Let's look at some napkin math: this HP ZBook Power is $7,500. It comes with an Nvidia RTX 3000 (8 GB) GPU. No slouch, but the VRAM capacity is quite low for running current large local models. Apple has a slight edge in memory capacity, but lower GPU performance usually; a MacBook Pro 16 with an M4 Max and 128 GB of Unified Memory is $5,399 (with the same amount of storage as the HP). So, if a company bought 100 HP dev workstations, that is $750,000. If a company bought 100 Apple MacBooks, it would be $539,900.

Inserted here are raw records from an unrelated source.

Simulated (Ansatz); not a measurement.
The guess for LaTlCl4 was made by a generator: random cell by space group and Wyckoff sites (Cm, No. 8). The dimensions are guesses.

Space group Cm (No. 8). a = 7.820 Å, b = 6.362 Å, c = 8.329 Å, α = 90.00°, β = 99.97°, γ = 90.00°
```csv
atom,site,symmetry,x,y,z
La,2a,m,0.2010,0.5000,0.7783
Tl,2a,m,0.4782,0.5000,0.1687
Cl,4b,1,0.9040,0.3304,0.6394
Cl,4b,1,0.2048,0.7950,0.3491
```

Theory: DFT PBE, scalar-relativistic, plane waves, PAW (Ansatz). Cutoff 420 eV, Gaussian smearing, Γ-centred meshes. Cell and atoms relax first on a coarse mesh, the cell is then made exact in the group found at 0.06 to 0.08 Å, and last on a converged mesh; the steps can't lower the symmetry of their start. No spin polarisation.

Now, this is almost 5–7x what it costs to just rent from an AI company for their large language models. But let me explain why the cost is worth it. First of all, this isn't a yearly subscription; this is a one-time cost. If you bought 100 MacBooks and they were used for 5 years—which is honestly close to how often new hardware is rotated in and out—this would be about on par with the money spent on renting AI. However, you might argue that these AI companies are always producing better AI models; well, you can always upgrade the local AI models too. It's not like you are locked into that platform.
The other factor for local AI is the time wasted. When you have to send a large prompt to a cloud-based AI, it will take a while for it to parse—and that is if it doesn't fail or a token limit isn't reached. With local AI, if it fails, you try again, and you never run out of tokens (not in the prompt, but available for use like credits) because you aren't paying for the compute. Also, since nothing is being sent, your proprietary code is de facto safer from prying eyes.
I am no fool, though. It is currently cheaper to just pay someone to run these AI models and not worry about them. But I can dream that I can have a local, on-device AI that can help me get my work done fast and without fear of throttling. The next step for AI should be size reduction. Just look at how datacenters are sprouting up like weeds, consuming tons of electricity to run themselves. AI should focus on efficiency now, just like how ARM processors have become so popular due to their equal (or better) performance in an incredibly more efficient package. There are quantized AI models working to make this a reality, but I would say until we have the same performance as thinking multi-billion parameter models, we haven't won. Also, we should think about these things from a conserving-the-earth perspective, too. And... if AI is more efficient, maybe more hardware would be cheaper and available for PC gamers.